Matthew Perrino | 60 comments Mod
There are plenty of novels where food plays a central role in the story. like Chocolat, One-Hundred Foot Journey, Gourmet Rhapsody, and many more. What's your favorite novel that involves food or cooking?

PS: cookbooks don't count!


message 2: by Dina (new)

Dina Roberts Probably Charlie and the Chocolate Factory.


message 3: by Matthew (new)

Matthew Perrino | 60 comments Mod
Charlie and the Chocolate Factory is a phenomenal choice!! I may have to agree with you on that one. Roald Dahl is one of my favorite authors.


message 4: by Carol (new)

Carol I love the book series by Lucy Burdette about The
Key West Food Critic and also Avery Aames' Cheese Shop
Mysteries. I always come away hungry after reading these books and try to make some of the foods or try brands of cheese mentioned in them.


message 5: by Kara (new)

Kara (kararota) | 30 comments Mod
Nora Ephron's Heartburn was probably the book that made me fall in love with food writing.


message 6: by Will (new)

Will Schwalbe | 11 comments I asked lots of friends this question and keep hearing people mention Like Water for Chocolate so I think I have to read that and see if it will become one of my faves, too. Who here has read it and what do you think?


message 7: by Craftnut (new)

Craftnut The School of Essential Ingredients - wonderful about people trying to find an outlet for their emotions, both good and tragic.

Love Diane Mott Davidsons culinary mysteries too, K. Every time she starts cooking, I want to get up and cook too.

The Cookbook Collector will make you think, it is a story that builds slowly. The cookbooks and the way they are archived is a metaphor for the life of the girl that assists the book buyer. So much he wants, and she can't see it for a long time.

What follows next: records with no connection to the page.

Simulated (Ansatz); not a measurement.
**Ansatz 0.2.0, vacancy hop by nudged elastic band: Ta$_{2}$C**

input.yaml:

If you like cozy mysteries, there are whole pages at SYKM devoted to foodie mystery series, just pick your arena - bakery, coffehouse, chocolate shop, donut shop, cheese shop, caterer, tea house, breakfast diner, winery, restaurant chef all the way to the fry cook that can see a ghost dog and communicate with the dead.

I adore food writing, both fiction and non-fiction.


message 8: by Will (new)

Will Schwalbe | 11 comments Craftnut wrote: "The School of Essential Ingredients - wonderful about people trying to find an outlet for their emotions, both good and tragic.

Love Diane Mott Davidsons culinary mysteries too, K. Every time she..."

What great suggestions. The Cookbook Collector sounds particularly wonderful -- what a great metaphor.


message 9: by Laurel (new)

Laurel Lafrance (llafrance) | 1 comments I love Joanne Fluke. I feel part of the neighborhood and she has more recipes than just desserts.


message 10: by Cathy (last edited May 05, 2014 12:47PM) (new)

Cathy The School of Essential Ingredients by Erica Bauermeister
made me want to take cooking lessons.


message 11: by Craftnut (new)

Craftnut Thanks, Will, yes you need to add those to your TBR. I haven't read Like Water for Chocolate, but I did see the movie years ago. Looking at the synopsis, the book is probably much better! I'll add that to my list of things to read.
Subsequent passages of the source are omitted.